Overall, my experience with the course was very good! All content is of overly high quality, explanations are clear and understandable and the topics covered are not at all only superficial, but indeed quite advanced. At the end of each section there are quizzes for reviewing your knowledge.
Here are a few examples of such questions:
Experienced Java developers might easily skip the first ten chapters, however, the higher ones were actually very interesting to me.
Among others, I got to learn about how type erasure of generics works, what heap pollution is, how the
volatile type modifier functions and that interfaces can have private, non-abstract methods.
Especially since it is free, I would definitely recommend the course, even to experienced Java developers.
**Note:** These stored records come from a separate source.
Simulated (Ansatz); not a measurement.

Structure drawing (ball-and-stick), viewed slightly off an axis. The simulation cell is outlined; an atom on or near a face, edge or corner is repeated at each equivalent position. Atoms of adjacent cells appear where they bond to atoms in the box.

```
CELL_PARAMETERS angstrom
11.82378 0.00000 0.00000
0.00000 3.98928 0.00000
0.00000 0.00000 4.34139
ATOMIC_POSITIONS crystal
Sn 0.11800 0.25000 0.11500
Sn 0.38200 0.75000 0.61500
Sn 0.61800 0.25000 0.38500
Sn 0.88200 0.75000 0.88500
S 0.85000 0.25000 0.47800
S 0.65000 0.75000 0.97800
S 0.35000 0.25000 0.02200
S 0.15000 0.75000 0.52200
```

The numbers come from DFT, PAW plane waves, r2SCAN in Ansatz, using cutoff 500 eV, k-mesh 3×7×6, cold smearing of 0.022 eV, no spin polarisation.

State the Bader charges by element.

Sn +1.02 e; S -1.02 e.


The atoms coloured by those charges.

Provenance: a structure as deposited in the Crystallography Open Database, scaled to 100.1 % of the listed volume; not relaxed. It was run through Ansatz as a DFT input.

After I had spent about 1.5 full work days for preparation, I eventually felt confident enough to register for the exam. It takes place online and you can choose from a variety of different dates and times.
I was perfectly satisfied with the learning path so far. However, there were a few points about the exam which I did not quite like that much.
While the certification program itself is offered by Oracle, the exam takes place through an external provider called Pearson VUE. Being spezialized on online exams, they take various measures to prevent cheating. In principle, this is a positive thing. I could not take a certificate seriously if I knew that you could google during the exam or do partner work. However, in my opinion, things were a bit too strict here.
First of all, you have to download and install a desktop application through which the exam itself is conducted. Unfortunately, it is only available for Windows and Mac and it turned out to be non-trivial to find a non-Linux computer with webcam and microphone at our office. The program runs full-screen and you can not exit to your desktop or other programs from it, which makes sense. Also, it automatically kills processes like
anydesk.exe and all kinds of software you might be able to use for cheating.
Before the exam starts, you are assigned an instructor, who, apparently, is an employee at Pearson VUE, sitting in a call center somewhere. He or she asks you to upload pictures of your surrounding environment, including your desk. Also, you need to provide your ID card. The guy asked me to remove nearly everything except my notebook from my desk. You are not allowed to have pen and paper on your desk, no smartphone, no smartwatch, no food or drinks, except water.
So far so good. However, at some point, things started to get a little ridiculous for my taste. I have an external monitor on my desk, which I was asked to unplug and show the unplugged power supply cable on webcam. During the exam, you are constantly being monitored through cam and microphone. If your face disappears on the webcam, you failed. If another person enters the room, you failed. A point at which I started to get annoyed was when the guy told me to not speak and not move my lips. I tend to speak questions and answers to myself while I analyze and think about them. Not allowed. I wanted to take a short break for a moment and look out of the window. Immediately, the guy reached out to me to remind me that if I looked away from my screen again, he would have to cancel my exam. Being monitored in such a strict way was distracting.
Eventually, I passed the exam after 90 minutes and 50 multiple-choice coding questions and got my certificate. The only disappointing thing about it is the fact that my last name,
Mütsch, is instead written as
M%C3%Btsch on it. I would not have guessed that non-ASCII characters like German umlauts would still be a problem in 2021. But anyway, I am happy that I passed the exam, which, indeed, was way harder than I would have expected.
All in all, I am still happy with this experience and would recommend it to any Java developer, too.